In Sicily, unlike in Sweden, you can still find small private specialised shops on every street corner. There are a few larger chains, but they are certainly in the minority.

When it comes to food shopping, Italians seem to go to their local store for their milk, pasta and canned goods, but for the rest they prefer the butcher, the vegetable man and of course the baker. This means that shopping can take quite some time, with the need to pop into several stores to find all the items on your list. However, Sicilians seem to see it as an excuse to socialise with their neighbours.


Since not all villages have specialised stores, there are plenty of mobile sellers who drive from village to village and park in the square, to sell fresh vegetables, fish or meat. Their schedule seems even more random than the shop opening times so it’s difficult to catch one on purpose, but we’re always happy to buy some fresh produce if we happen to come across one in our village.
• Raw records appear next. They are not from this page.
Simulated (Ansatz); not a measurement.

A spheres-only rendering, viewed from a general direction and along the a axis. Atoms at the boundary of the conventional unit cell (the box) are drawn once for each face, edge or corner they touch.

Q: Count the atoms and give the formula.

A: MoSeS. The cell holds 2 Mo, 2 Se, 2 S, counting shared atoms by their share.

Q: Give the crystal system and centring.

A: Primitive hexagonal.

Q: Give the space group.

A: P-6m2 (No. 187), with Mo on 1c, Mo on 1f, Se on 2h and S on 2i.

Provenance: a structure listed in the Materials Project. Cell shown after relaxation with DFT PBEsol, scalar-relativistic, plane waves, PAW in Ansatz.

Another peculiarity when it comes to Sicilian shops is their names. Instead of naming the shop after what they sell, they like to inform potential customers of what the shop doesn’t only sell. In our local village the little food store is called “Non solo carne” or “Not just meat” and in Ribera the tool shop is called “Non solo ferrmente” or “Not just iron”.


We wonder if the Mafia should perhaps follow this trend and rename themselves “Not just extortion”?

Saturday, May 14, 2011

Afternoons at the beach

As the weather has gotten much warmer during the last week, we have started spending more time at the beach and less in the car. We still take the odd trips to nearby cities to do some shopping, wander around or have some lunch, but not like before. We’ve settled into something of a daily routine; a morning walk into the village to buy bread from the bakery, lunch-time spent in the cool shade of our home or with our friends at the pasticceria and afternoons at the beach.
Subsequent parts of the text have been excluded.